Towards Understanding the Generalizability of Delayed Stochastic Gradient Descent

TL;DR

This paper provides new theoretical bounds on the generalization error of asynchronous delayed stochastic gradient descent, showing that delays can actually reduce generalization error, supported by experiments.

Contribution

It introduces sharper generalization error bounds for delayed SGD using generating function analysis, revealing delays can improve generalization.

Findings

Asynchronous delays can reduce the generalization error of SGD.

New bounds are established for quadratic convex and strongly convex problems.

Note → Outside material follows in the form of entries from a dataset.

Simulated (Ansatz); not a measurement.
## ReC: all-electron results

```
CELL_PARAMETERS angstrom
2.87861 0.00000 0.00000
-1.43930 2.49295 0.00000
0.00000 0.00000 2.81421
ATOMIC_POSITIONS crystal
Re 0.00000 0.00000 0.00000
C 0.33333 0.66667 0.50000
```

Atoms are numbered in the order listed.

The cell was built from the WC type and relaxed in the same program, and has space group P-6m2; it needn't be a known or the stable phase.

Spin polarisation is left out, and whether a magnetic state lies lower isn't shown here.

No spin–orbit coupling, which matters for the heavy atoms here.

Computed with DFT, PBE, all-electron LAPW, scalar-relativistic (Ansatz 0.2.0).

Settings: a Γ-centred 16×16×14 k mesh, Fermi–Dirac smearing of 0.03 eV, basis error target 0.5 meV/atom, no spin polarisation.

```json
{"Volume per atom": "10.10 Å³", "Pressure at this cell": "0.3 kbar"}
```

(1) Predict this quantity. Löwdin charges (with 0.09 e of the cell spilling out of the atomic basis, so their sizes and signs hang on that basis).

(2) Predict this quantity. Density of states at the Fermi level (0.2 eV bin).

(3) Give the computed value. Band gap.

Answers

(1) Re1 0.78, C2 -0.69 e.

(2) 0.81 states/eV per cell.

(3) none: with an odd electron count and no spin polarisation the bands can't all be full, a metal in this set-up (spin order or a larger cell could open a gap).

Experimental results support the theoretical findings.

Abstract

Stochastic gradient descent (SGD) performed in an asynchronous manner plays a crucial role in training large-scale machine learning models. However, the generalization performance of asynchronous delayed SGD, which is an essential metric for assessing machine learning algorithms, has rarely been explored. Existing generalization error bounds are rather pessimistic and cannot reveal the correlation between asynchronous delays and generalization. In this paper, we investigate sharper generalization error bound for SGD with asynchronous delay $\tau$. Leveraging the generating function analysis tool, we first establish the average stability of the delayed gradient algorithm. Based on this algorithmic stability, we provide upper bounds on the generalization error of $\tilde{\mathcal{O}}(\frac{T-\tau}{n\tau})$ and $\tilde{\mathcal{O}}(\frac{1}{n})$ for quadratic convex and strongly convex problems, respectively, where $T$ refers to the iteration number and $n$ is the amount of training data. Our theoretical results indicate that asynchronous delays reduce the generalization error of the delayed SGD algorithm. Analogous analysis can be generalized to the random delay setting, and the experimental results validate our theoretical findings.